I say, “writing saved my life, so I teach writing as if it might save yours.”
This means I teach writing as more than writing. More than a way to publish, earn respect, make money, etc. I do those things with my own writing, and you strive for that, too, what I teach will surely be valuable to you on that path. But I teach writing as more than these “outcomes.” I teach writing as a way of living. A richer, more electric way of living, one that can bring your pages to life, while also bringing you to life, or back to life.
Above all, if you want to write, you have to see—and not only (if at all) with your eyes.
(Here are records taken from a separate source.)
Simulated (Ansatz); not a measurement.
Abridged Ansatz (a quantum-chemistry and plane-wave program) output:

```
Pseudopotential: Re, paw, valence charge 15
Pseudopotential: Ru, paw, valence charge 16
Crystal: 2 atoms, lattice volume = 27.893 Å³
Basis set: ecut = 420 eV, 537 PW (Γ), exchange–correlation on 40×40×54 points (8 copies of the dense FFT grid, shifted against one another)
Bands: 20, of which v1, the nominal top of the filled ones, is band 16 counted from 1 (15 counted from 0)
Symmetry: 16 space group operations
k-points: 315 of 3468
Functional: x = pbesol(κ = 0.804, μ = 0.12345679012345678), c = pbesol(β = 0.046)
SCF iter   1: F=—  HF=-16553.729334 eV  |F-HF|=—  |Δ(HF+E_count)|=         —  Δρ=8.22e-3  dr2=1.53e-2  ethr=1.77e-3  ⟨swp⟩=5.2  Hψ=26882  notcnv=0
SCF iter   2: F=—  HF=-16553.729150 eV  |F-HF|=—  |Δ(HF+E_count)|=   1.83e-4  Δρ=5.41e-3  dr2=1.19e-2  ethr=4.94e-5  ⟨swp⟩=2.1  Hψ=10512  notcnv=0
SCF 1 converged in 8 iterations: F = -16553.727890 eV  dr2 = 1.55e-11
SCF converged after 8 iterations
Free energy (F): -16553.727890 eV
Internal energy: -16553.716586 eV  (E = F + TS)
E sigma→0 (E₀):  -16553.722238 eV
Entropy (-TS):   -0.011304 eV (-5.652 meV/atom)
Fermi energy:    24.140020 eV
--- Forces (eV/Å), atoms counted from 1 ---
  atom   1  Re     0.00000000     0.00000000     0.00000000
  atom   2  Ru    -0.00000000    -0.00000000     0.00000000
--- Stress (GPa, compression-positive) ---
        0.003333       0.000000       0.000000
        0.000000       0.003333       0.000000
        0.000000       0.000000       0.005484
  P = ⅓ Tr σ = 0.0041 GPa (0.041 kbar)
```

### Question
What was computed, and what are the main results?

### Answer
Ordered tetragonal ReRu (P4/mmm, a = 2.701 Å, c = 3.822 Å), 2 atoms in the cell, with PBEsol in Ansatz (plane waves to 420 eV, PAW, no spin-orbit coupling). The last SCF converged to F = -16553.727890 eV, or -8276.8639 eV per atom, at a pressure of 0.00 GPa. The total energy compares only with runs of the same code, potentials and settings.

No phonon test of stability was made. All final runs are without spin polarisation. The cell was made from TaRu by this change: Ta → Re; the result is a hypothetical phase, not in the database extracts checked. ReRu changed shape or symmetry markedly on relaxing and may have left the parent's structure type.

Helen Keller understood this and expressed it unabashedly:
I have walked with people whose eyes are full of light, but who see nothing in wood, sea, or sky, nothing in city streets, nothing in books. What a witless masquerade is this seeing! It were better far to sail forever in the night of blindness, with sense and feeling and mind, than to be thus content with the mere act of seeing. They have the sunset, the morning skies, the purple of distant hills, yet their souls voyage through this enchanted world with a barren state.
In my advanced fiction class at Moose Lake prison, we’re focusing the entire semester on how to write scenes. The English word scene comes from the Latin word scaenicus, which means “dramatic, theatrical,” and from the Greek word skenikos, from skene, “wooden stage for actors.”
In a scene acted out on a stage or screen, character(s) move through time and space—and we watch them. In a written scene on a page, it is exactly the same: character(s) move through time and space and we watch them.
Which is to say, we see them.
Whether we read with our physical eyes or with our hands, using Braille, we “see” scenes on the page thanks to a specific part of our brain known as the visual cortex. In fact, the brain is more important in the function of sight than our physical eyes are—and in the case of “seeing” what we read, the brain plays an even more crucial role, because the visual cortex activates the “inner eye,” or the eye of imagination.1
It’s by using our inner eye, this eye of imagination, that we construct the images conveyed on the printed page.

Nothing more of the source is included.